For the first time in possibly a million years of human wondering, we are not simply imagining the beginning: We are observing it, in radiation that has been traveling to us since the Big Bang, possibly bearing information generated even earlier. Theorists are piecing the data together into humanity’s first verifiable creation story.

Most educated people today have an essentially Newtonian picture of the universe as a place, devoid of all human meaning, in which we happen to find ourselves. If people come to understand the emerging scientific cosmology, however, they may see from what we know of the early universe that we actually are part of an extraordinary adventure. With its mind-expanding imagery, this emerging cosmology gives us a new cosmic perspective, a powerful source of awe, and a potential source of meaning in our everyday lives.

Expansion of the Universe

In 1929, Edwin Hubble discovered the expansion of the universe by showing that the more distant a galaxy is from us, the faster it is moving away. Astrophysicists ran the movie backward and realized that the universe had to have started out extremely hot and dense.

The earliest point was named–derisively by astronomer and novelist Fred Hoyle, whose steady state theory it eventually replaced–the “Big Bang.” Standard Big Bang theory explains the creation of the light elements of matter in the first three minutes and seems to be right as far as it goes, but it does not explain what preceded that or what has followed.

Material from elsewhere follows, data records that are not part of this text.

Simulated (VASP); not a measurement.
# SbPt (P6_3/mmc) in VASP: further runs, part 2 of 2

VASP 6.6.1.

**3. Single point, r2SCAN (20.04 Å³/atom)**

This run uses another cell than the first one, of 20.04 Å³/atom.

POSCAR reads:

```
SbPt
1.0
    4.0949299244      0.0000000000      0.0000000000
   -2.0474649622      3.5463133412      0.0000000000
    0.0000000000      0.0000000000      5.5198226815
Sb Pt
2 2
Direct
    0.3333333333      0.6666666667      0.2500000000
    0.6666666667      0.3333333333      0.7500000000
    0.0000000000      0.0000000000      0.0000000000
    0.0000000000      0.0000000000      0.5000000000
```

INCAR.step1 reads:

Gravity alone could not have created the complex large-scale structures and flows of galaxies that are observed to exist. Gravity magnifies differences–that is, if one region is ever so slightly denser than average, it will expand a bit more slowly and grow relatively denser than its surroundings, while regions with less than average density will become increasingly less dense. But if matter after the Big Bang was absolutely evenly distributed, gravity would have done nothing but slow down the overall expansion.

Consequently, either some unknown force acting after the Big Bang formed the giant structures we observe today–which looks increasingly dubious else gravity must have had some differences in density to work with from the beginning. What could have caused these differences in density? Big Bang theory is silent about its own initial conditions.

Exponential Growth

The theory of inflation, proposed in the early 1980s by Alan Guth and others, says that for an extremely small fraction of a second before the Big Bang–much less time than it would take light to cross the nucleus of an atom–the universe expanded exponentially, inflating countless random quantum events in the process.

The density differences in the universe reflect these quantum events, enormously inflated. This is the best theory cosmologists have for the origin of the needed density differences. Inflation is exponential growth–the longer it goes on, the faster it gets.

Kabbalah: A Parallel Theory

Kabbalah, medieval Jewish mysticism, is the only traditional cosmology we know of in which the universe was understood to have begun in a point and expanded. We are not kabbalists, nor are we trying to promote Kabbalah. We are not arguing that Kabbalah was prescient, or that the kabbalists somehow knew mystically what science is now discovering.

We are interested in Kabbalah because it developed a set of ideas describing the origin of an expanding universe and integrated these ideas into its religious worldview. Can Kabbalah help us to integrate the scientific concepts we have been describing into our own culture?

Kabbalah is an example of a cosmology resembling our own which successfully penetrated and enriched the lives of a society. In the sixteenth century, the great kabbalist Isaac Luria developed the scheme further, teaching that in the beginning, God began to withdraw into self-exile in order to make space for the universe.

Repairing the World

God envelopes the universe, in the Lurianic way, but when God withdrew, evil became possible inside. God sent holy light into the world, but the world was too weak to hold God’s glory. Its cornerstones were vessels that shattered in the light. The role of the Jews is to repair the shattered vessels by re-collecting the sparks of God in the world.

Tzimtzum is the name of God’s self-exile. Tikkun olam is the repairing of the world. For Jews in the century or so after the expulsion from Spain in 1492, the concept of a God in exile gave cosmic meaning to their people’s traumatic and seemingly endless history of expulsions and exiles. The cosmology alone, however, did not provide the meaning. It came from the circumstances of their lives and their era, but it was expressible at a deep and satisfying level with the help of their kabbalistic cosmological myth. Can the same become true with modern cosmology?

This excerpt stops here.